1.
Today’s story of the unfitness and emptiness of Donald Trump in the White House is his ignorance and lack of human empathy in receiving Nadia Murad, “an Iraqi who was awarded the Nobel Peace Prize in 2018 for speaking out about her agonizing torture and rape in Islamic State captivity.”
Murad, who lives in Germany, told Trump that she never wanted to be a refugee but that ISIS murdered her mother and six brothers.
“Where are they now?” Trump asked.
“They killed them,” she repeated. “They are in the mass grave in Sinjar, and I’m still fighting just to live in safety.”

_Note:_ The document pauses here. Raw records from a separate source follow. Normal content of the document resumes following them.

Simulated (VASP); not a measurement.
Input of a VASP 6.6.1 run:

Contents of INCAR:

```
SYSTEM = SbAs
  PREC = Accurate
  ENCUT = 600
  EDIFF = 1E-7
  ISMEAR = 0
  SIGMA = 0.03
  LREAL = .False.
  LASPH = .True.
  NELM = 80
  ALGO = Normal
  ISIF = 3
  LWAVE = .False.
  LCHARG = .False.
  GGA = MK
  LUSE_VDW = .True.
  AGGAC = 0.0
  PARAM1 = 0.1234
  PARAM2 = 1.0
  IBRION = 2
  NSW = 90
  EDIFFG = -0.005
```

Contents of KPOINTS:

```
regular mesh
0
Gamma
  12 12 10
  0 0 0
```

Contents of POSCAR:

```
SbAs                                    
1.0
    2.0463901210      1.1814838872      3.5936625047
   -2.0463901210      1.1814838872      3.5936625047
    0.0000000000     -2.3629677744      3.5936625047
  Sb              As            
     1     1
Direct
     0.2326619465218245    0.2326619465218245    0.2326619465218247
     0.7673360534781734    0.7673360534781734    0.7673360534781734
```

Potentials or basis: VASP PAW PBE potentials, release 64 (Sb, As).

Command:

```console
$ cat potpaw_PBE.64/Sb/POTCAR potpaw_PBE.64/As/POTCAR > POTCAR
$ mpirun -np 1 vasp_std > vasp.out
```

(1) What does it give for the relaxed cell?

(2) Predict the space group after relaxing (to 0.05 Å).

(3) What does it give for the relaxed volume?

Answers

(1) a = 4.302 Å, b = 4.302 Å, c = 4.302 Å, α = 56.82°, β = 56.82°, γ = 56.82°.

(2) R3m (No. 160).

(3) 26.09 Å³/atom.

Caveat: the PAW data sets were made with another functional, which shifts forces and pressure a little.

“I know the area very well that you’re talking about,” Trump responded.
Now we, who are reading this, know very well that Trump has no idea of the area where Nadia Murad lived. He had no idea why she won the Nobel Peace Prize. He almost certainly does not know who she is.
So why isn’t his utter emptiness a bigger deal?
2.
Today is July 20, 2019. It is the 75th anniversary of the 20 July Plot of 1945. This was an unsuccessful attempt to assassinate Adolph Hitler. As Boris Ruge, Germany’s Deputy Ambassador to the US, says
On this day, 75 years ago, #Stauffenberg and others risked all to decapitate the Nazi regime and end the war. Those involved were soldiers and civilians. They came from the left and the right of the political spectrum. We will remember them.
7,000 people were arrested; nearly 5,000 executed. One of those executed for being part of the conspiracy was the Pastor and Theologian Dietrich Bonhoeffer, who was already in prison for being part of another conspiracy. His “letters and papers from prison” indicate his anticipation of 20 July and his disappointment at its failure.
I have been reading Bonhoeffer’s writings from 1932-1933, the time that Hitler took over. He says:
“Speak out for those who cannot speak” — who in the church today remembers that this is the very least the Bible asks us in such times as these?
But in the middle of his letters, there is this paragraph:
I recently came across the fairy tale of “The Emperor’s New Clothes,” which really is relevant for our times. All we are lacking is the child who speaks up at the end.
This sent me to Hans Christian Andersen.
And, in my mind, I had the question “It’s not only that we need somebody to speak up. What if someone speaks up, but nobody listens?”
3.
Hans Christian Andersen wrote “The Emperor’s New Clothes” in 1837. It’s worth reading again — especially if you haven’t looked at it since you were a child.
I won’t tell the story again. I do think it’s relevant to our times.
But sadly . . .
"But he hasn't got anything on," a little child said.
"Did you ever hear such innocent prattle?" said its father. And one person whispered to another what the child had said, "He hasn't anything on. A child says he hasn't anything on."
"But he hasn't got anything on!" the whole town cried out at last.
The Emperor shivered, for he suspected they were right. But he thought, "This procession has got to go on." So he walked more proudly than ever, as his noblemen held high the train that wasn't there at all.
. . . when the child speaks up, nothing changes.
Perhaps in a democracy things will work out differently than in an Empire, or a Reich.